Tax shelters and the Code: navigating between text and intent

Virginia Tax Review, Spring, 2007 by Steven A. Dean, Lawrence M. Solan

Thus, the basic rule of statutory interpretation is enforcing the intention of the legislature, and lenity comes into play only when a statute overthrows what were then seen as natural rights or fundamental principles.

Second, many statutes have both criminal and civil remedies. Among them are the antitrust laws, securities laws, the Copyright Act, and various environmental laws. (58) Only rarely does the Supreme Court use lenity as the basis of a decision in a civil case, however. Much of the time, especially when there is both an administrative agency empowered to engage in civil enforcement and a Department of Justice bureau to which criminal cases are referred, enforcement actually becomes more aggressive over time. For example in United States v. O'Hagan, (59) the Court interpreted the securities laws broadly in a criminal case despite the fact that the issue had been unsettled in both civil and criminal contexts. It does not appear that the application of lenity in civil cases is becoming the norm.

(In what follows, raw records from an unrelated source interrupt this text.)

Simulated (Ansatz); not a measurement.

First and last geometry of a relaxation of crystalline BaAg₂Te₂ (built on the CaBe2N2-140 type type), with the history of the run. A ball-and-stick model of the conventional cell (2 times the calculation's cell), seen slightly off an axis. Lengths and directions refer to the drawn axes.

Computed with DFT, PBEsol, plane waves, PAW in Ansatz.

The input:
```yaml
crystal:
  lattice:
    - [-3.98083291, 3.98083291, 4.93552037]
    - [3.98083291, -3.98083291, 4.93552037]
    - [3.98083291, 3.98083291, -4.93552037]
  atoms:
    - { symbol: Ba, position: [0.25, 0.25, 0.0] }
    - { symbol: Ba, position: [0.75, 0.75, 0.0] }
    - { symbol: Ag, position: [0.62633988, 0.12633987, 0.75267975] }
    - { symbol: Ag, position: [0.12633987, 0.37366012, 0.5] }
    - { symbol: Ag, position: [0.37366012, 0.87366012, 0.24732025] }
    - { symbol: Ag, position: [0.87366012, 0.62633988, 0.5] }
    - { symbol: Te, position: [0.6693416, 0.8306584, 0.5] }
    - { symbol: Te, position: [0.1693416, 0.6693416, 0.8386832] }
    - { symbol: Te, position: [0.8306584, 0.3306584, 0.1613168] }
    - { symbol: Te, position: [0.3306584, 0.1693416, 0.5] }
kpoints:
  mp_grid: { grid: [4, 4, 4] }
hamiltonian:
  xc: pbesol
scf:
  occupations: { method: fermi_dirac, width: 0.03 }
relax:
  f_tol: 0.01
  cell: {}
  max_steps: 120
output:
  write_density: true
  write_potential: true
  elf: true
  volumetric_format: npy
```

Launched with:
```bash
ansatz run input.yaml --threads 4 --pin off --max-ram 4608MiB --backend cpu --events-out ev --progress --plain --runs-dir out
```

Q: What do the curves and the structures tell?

Third, as Hickman notes, tax fraud has a strong mens rea element. In Cheek v. United States, (60) the Supreme Court held that criminal liability for violating the Code requires proof that the taxpayer knew the law and thwarted it. This reduces the pressure on courts to apply lenity across the board. There is no serious likelihood that a broad interpretation of the Code in a civil case will lead to ever-increasing criminal liability, because only those who know their obligations can be successfully prosecuted. We see no evidence that the Court will revoke the Cheek doctrine.

The absence of a mechanical rule of lenity in tax shelter cases does not mean, however, that the government will have an easy time of it. Tax law has its own rule akin to the rule of lenity: "Setting the tone for our statutory analysis is the principle that statutes imposing a tax are construed liberally in favor of the taxpayer." (61) Courts are notoriously inconsistent in applying this doctrine, just as they are inconsistent in applying the rule of lenity. (62) One problem that arises is the determination of when in the interpretive process the principle applies. Should courts resort to favoring the taxpayer relatively early in the process, it will be harder for the government to prevail. If, in contrast, courts do not apply this principle unless they have determined that the statute is ambiguous and fail to glean legislative intent from other inquiry, then the rule will be applied less frequently. Typically, the rule is applied--if at all--in this narrower set of circumstances.

For example, section 4471 of the Code imposes a $3.00 tax per cruise ship passenger, imposed "either at the time of first embarkation or disembarkation in the United States." (63) The question in Royal Caribbean Cruises, Ltd. v. United States, (64) was whether the tax applies when the ship begins and ends its voyage outside of the United States, but makes stops in United States ports as part of the voyage. After looking at various regulations, instances of trade usage, and a few dictionaries, the court found that the terms "embarkation" and disembarkation" are ambiguous. The terms could mean the beginning and end of a voyage, or getting on and off the ship at any time. Consequently, with no strong evidence to resolve the ambiguity, the court gave the taxpayer the benefit of the doubt.